The appellant explained to the military judge during the inquiry into the providence of his pleas that he shared a room in the barracks with Gannon and Floyd and that he permitted a civilian named Smith to go into the room to steal the two radios. Smith also took Floyd’s money which was inside his radio.
The court-martial sentenced the appellant to a bad-conduct discharge, confinement at hard labor for five months, and forfeiture of $334.00 per month for five months. Pursuant to a pretrial agreement, the convening authority approved only the bad-conduct discharge, confinement at hard labor for three months and forfeiture of $334.00 per month for three months. The case is before this Court for mandatory review pursuant to Article 66, Uniform Code of Military Justice, 10 U.S.C. § 866 (1976).
The appellant contends on appeal, for the first time, that since there was a single larceny, the offenses are multiplicious for both findings and sentence. We agree that it was improper to charge the appellant with separate offenses when the articles were all taken in one transaction.
When a larceny of several articles is committed at substantially the same time and place, it is a single larceny even though the articles belong to different persons. Thus, if a thief steals a suitcase containing the property of several persons or goes into a room and takes property belonging to various persons, there is but one larceny, which should be alleged in but one specification. [Emphasis added.]

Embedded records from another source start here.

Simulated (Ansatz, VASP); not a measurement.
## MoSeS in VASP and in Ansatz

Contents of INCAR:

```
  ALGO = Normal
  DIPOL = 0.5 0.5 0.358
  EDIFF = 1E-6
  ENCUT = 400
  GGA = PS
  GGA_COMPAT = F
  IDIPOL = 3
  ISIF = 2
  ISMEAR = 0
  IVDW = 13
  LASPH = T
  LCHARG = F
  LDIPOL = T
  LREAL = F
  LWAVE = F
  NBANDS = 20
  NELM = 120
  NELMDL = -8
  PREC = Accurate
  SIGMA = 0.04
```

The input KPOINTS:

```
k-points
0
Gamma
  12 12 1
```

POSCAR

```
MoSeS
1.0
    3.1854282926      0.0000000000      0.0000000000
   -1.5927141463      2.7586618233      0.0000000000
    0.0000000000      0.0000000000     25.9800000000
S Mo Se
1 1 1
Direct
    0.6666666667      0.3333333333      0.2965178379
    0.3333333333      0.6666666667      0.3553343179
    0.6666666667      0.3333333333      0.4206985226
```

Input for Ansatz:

Paragraph 200a(8), Manual for Courts-Martial, United States, 1969, (Revised edition). See paragraph 26b, Manual for Courts-Martial, United States, 1969 (Revised edition); United States v. Gutierrez, 42 C.M.R. 521 (A.C.M.R.1970); United States v. Brown, 38 C.M.R. 524 (A.B.R.), pet. denied, 38 C.M.R. 441 (C.M.A.1967).
Three issues are raised by the appellant’s contention: Whether we must dismiss one or more of the multiplicious specifications, whether we must set aside the pleas of guilty as improvident because of a substantial misunderstanding of the maximum punishment, and whether we must grant sentence relief because of the military judge’s incorrect sentencing instructions.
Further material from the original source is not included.